Oracle PL/SQL Explicit Cursors

Explicit cursors are created by the programmer, and with these you can do operations on a set of rows, which can be processed one by one. You use explicit cursors when you are sure that the SQL statement will return more than one row. You have to declare an explicit cursor in the declare section at the beginning of the PL/SQL block. Once you declare your cursor, the explicit cursor will go through these steps:

Explicit cursors Declare This clause initializes the cursor into memory.

Explicit cursors Open The previously declared cursor is now open and memory is allotted.

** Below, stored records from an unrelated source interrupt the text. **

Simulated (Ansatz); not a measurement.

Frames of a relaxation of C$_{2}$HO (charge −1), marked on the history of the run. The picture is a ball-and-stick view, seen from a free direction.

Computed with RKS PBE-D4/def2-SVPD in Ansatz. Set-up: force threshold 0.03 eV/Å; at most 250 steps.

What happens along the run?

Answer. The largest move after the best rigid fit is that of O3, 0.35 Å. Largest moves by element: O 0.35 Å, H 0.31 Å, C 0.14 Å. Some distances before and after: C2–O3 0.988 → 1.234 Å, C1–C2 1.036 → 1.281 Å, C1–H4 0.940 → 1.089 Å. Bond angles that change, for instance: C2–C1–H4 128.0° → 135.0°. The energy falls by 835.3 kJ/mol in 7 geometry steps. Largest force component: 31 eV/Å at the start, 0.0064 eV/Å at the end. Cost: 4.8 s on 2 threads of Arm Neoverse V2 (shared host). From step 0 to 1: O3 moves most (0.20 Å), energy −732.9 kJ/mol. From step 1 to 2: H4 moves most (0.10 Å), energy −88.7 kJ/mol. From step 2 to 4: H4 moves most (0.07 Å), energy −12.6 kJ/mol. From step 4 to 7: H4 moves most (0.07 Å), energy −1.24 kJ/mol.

Explicit cursors Fetch The previously declared and opened cursor can now access data;

Explicit cursors Close The previously declared, opened, and fetched cursor is closed, which also releases memory allocation.

SQL> set serveroutput on;
SQL> Declare
2 Cursor empcursor(empn in number)
3 Is select * from emp where empno=empn;
4
5 Empvar emp%rowtype;
6 Begin
7 Dbms_output.put_line('Getting records for employee no. 7521');
8 Open empcursor(7521);
9 Loop
10 Fetch empcursor into empvar;
11 Exit when empcursor%notfound;
12 Dbms_output.put_line('emp name : ' || empvar.ename);
13 Dbms_output.put_line('emp salary : ' || empvar.sal);
14 End loop;
15 Close empcursor;
16 End;
17 /
Getting records for employee no. 7521
emp name : WARD
emp salary : 1250

PL/SQL procedure successfully completed.

Cursor Attributes

Here are the main cursor attributes:

%ISOPEN It returns TRUE if cursor is open, and FALSE if it is not.

%FOUND It returns TRUE if the previous FETCH returned a row and FALSE if it did not

%NOTFOUND It returns TRUE if the previous FETCH did not return a row and FALSE if it did.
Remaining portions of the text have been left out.